ARTS & CULTURE

Artist Hand-Sews Her Own Hair To Create Lavish, Haunting Drawings

03/12/2015 11:14 am ET | Updated Mar 12, 2015

It was an off-hand comment from a friend that originally prompted Dallas-based artist Rosemary Meza-DesPlas to begin working in her unusual medium of choice — her own hair.

Back in 2000, Meza-DesPlas was working on a large-scale wall drawing when a friend remarked that her work was so thin and fine that it reminded her of human hair. And it all happened from there. Before long, she began experimenting, initially attempting to glue the hair — “too messy,” Meza-DesPlas says — and eventually sewing it to a canvas. Though the process was very time-consuming, she was happy with the result.

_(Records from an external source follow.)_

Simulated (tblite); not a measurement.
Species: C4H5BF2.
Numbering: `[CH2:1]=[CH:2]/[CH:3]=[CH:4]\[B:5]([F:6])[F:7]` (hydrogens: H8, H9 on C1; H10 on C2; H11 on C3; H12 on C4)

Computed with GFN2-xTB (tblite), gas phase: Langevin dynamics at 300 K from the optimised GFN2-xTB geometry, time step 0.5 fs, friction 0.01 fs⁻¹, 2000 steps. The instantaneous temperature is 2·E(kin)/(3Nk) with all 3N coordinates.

“It’s a nice idea that my hair is living on, being recycled, if you will, and being given a new context in artwork,” Meza-DesPlas explained to HuffPost.

not hattie

"I'm Not Hattie, I See Red," 2013. Hand-sewn Human Hair on Canvas with red thread.

Meza-DesPlas, whose latest exhibition “I Love You, Man: I Think This is the Beginning of a Beautiful Friendship” is on display through March 28 at ARC Gallery and Educational Foundation in Chicago, says that when she was first starting out using her own hair in her drawings, she typically used graphite for about half of the work and her hair for the other half. But as she’s grown more accustomed to manipulating and sewing her hair, she now presents work that is entirely her own hair, with few exceptions.

In order to source her materials, Meza-DesPlas runs her fingers through her hair every morning, holding onto the strands that fall out. She also collects her hair from the shower and, when it’s time to get to work, she sorts it from shorter hairs to longer hairs. It’s become a ritual for her.

peck not prick

"Peck, not Prick." Hand-sewn human hair on canvas, 2014, 25" x 34". Below, the same piece, part of "I Love You, Man..," in closer detail.

peck not prick detail

“I like the dichotomy of using hair because there’s the idea that hair can be sexy and engaging to people and then on the other hand it can be repulsive, like a hair in your soup or a hair on your hotel pillow,” Meza-DesPlas explained.

She also separates a growing number of grey hairs, which she said first started showing up about five years ago, from the pack. In order to feature other different shades — such as red or a darker brown — she dyes her hair and saves it so she can use it at a later time.

“I think at some point, I’ll have to switch to a dark background using my grey hair on it,” she laughed, saying she might experiment with the grey this summer.

cry die or pies

"Cry, Die or Just Make Pies," 2013. Hand-sewn human hair on canvas.

Meza-DesPlas says she was also interested in the biblical imagery associated with hair, such as Samson losing his strength when his hair was cut and how Mary Magdalene washed the feet of Jesus with her hair. A Donatello sculpture depicting Mary Magdalene with long, scraggly hair that segues directly into her clothes was also an inspiration.

“Hair has an unruliness to it, we try to control it and make it do certain things and hair has a mind of its own, it snakes out when it wants to and does certain things when it wants to,” she said. “It has a sense of life to it and I feel like my drawings have a sense of life to them.

As for what people make of her work, Meza-DesPlas said many viewers think from afar that her drawings are made with pencils, and only realize the unusual composition when they get closer up.

“Maybe it’ll make them think of their own mortality or about things that have died that can be given new life,” she added.

bourbon hair drawing

"One Bourbon, One Scotch, One Beer," 2015. Hand-sewn human hair on canvas with watercolor and thread, 25" x 34".

jiggle

"Jiggle, Jiggle, Jiggle," 2012. Hand-sewn human hair on canvas.

under the influence actual

"Woman Under the Influence," 2008. Hand-sewn human hair on canvas.